My coffee from my new coffee pot tasted like plastic. I hope I'm not going to die from it, but at least my internet is working atm, so yay.
 
I miss being a kid mostly because of the days I got to spend at nearby flea markets.
 
I miss nuance. I wonder how people who spend even the smallest daily amount of time on social media do not slowly slip into insanity...or maybe I'm wrong about making that assumption in the first place.
 
Man I'm hungry, even though I had good egg burrito and even went out for some ice cream.
'Also I wish I could fall back asleep.
 
Gotta love it when only one version of events is allowed. Cool story bro.

Can't be too mad though. It feels nice that spring is here, we're actually getting a warm day today. Tomorrow I'm going to do my first mow of the season.

Feeling sad about other things though. It makes it hard to just enjoy things like I used to be able to. Things were really better before and I wish I knew it then.
 
So, to make a long story short; I was scapegoated and made to feel like honeysuckle over being 15 minutes late for work simply because co-workers wanted an entire day off from overnight stock work. I pulled into an empty parking lot and a last minute text from a co-worker who already went home and purposely waited until then to text me. So, that just screams that it was discussed before walking in with the other manager that I texted I was running late and it was all planned out. Whom "seemingly" texted one of the co-workers instead of me that she was calling out. I wasn't born yesterday.... None of it makes any sense and his text message was nothing but over compensation. I just hate the fact that my feelings are to be manipulated and I'm easily made to feel bad cos I'm always the 'nice and fair-minded' manager. Not today! I called them out on their bullshit.

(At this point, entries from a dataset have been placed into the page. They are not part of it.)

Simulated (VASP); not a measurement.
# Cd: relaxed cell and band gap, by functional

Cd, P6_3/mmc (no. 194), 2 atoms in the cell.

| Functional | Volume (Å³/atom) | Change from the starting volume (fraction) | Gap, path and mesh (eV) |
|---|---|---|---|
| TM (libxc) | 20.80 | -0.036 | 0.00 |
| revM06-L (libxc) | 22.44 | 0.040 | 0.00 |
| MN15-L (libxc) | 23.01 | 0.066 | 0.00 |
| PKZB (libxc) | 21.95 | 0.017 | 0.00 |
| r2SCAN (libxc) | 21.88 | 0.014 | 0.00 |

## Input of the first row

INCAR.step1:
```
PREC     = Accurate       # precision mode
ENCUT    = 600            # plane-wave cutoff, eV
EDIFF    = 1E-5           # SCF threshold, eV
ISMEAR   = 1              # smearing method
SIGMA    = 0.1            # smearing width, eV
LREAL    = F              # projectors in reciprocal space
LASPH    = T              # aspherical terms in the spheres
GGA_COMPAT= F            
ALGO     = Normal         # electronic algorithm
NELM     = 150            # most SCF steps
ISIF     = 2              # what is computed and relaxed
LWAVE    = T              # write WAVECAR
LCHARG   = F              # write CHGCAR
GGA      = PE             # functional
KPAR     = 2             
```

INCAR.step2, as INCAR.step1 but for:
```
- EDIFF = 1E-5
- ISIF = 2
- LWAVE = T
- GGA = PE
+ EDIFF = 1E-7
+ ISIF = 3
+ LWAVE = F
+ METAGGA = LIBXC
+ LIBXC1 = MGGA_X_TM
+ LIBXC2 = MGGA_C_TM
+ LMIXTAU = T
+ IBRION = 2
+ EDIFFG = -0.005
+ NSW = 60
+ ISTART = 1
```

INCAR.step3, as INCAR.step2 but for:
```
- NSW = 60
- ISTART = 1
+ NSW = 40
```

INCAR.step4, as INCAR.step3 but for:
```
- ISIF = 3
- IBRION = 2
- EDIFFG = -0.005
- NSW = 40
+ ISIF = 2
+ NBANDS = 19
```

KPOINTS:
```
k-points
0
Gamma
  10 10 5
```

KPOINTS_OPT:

This is why it's very hard to find honest and loyal people or simply people who treat you in the same regard. I can't resort into self-justified bullshit and turn into those people too. It's a never ending cycle and it goes against everything that I am.... Don't know how I still linger with this faith of humanity when I'm constantly around nothing but manipulative ********, sociopaths, and have been catfished twice in my life...
 
TheSkaFish said:
I'm thinking that I wish I could wring all this beer out of my brain.  I need to remember not to drink this much, especially on weeknights, cause I felt like a zombie all day today.

Stop drinking. You're too good for that honeysuckle. :club:
 
AmyTheTemperamental said:
TheSkaFish said:
I'm thinking that I wish I could wring all this beer out of my brain.  I need to remember not to drink this much, especially on weeknights, cause I felt like a zombie all day today.

Stop drinking. You're too good for that honeysuckle. :club:

Hey, watch it with that club!  My head was hurting plenty already.

But in all seriousness, thank you for being concerned for my health :)
 
I get angry thinking about all these unwritten, unspoken rules that I'm just now finding out about, things that are second nature to most, but things I would have never known if I didn't find out somewhere. I feel like I have to think more about what I'm doing, I have to be more careful, more conscious than most people, because I don't have all this stuff instinctively. It's no one's fault, I don't blame anyone for it, but I feel like an animal that was raised in a zoo. Sure, the zoo was safe, and it was even fun, but I don't have the instincts of a wild animal. I'm having to learn them manually. Growing up, I didn't just KNOW how to ward off predators and fight for my place in the pecking order, and why it's important. And now I don't just KNOW how to do the mating dance, how it works and why. I just took the rules I'd been told about life at face value, and I just did whatever instead of finding a way to get a competitive advantage in life. But the more I live, the more I feel like life is all about competition, whether you want it to be or not. Even in the first world. I naively believed that us humans would want to choose to be above the law of the jungle, since the way life used to be was cold and harsh but now we were more free to choose something nicer and better. But I find that's not the case. Most people it seems, embrace the law of the jungle, survival of the fittest, because they think they are the fittest. Again, I naively thought I could opt out of competition since I didn't think I could compete, but also because I didn't think that's what life should be about. I thought confidence meant doing your own thing, doing what you wanted and felt was right, being yourself and I thought I was fine because that's what I was doing. But it didn't occur to me that I had to live up to others' standards at the same time, especially as it relates to attraction. I wish I knew all this a long time ago, because I would have known more about why people are the way they are, and how to respond to it. And also because I'm starting to feel like to really get somewhere in life, you have to do a lot of things right for a long time. And time is something I no longer have a lot of - at least, not time to learn, grow, figure out what I'm doing. I should be well on my way to somewhere by now. Instead I find myself well on my way to exactly where I don't want to go. I only hope it's not too late to change my trajectory and catch up, somehow.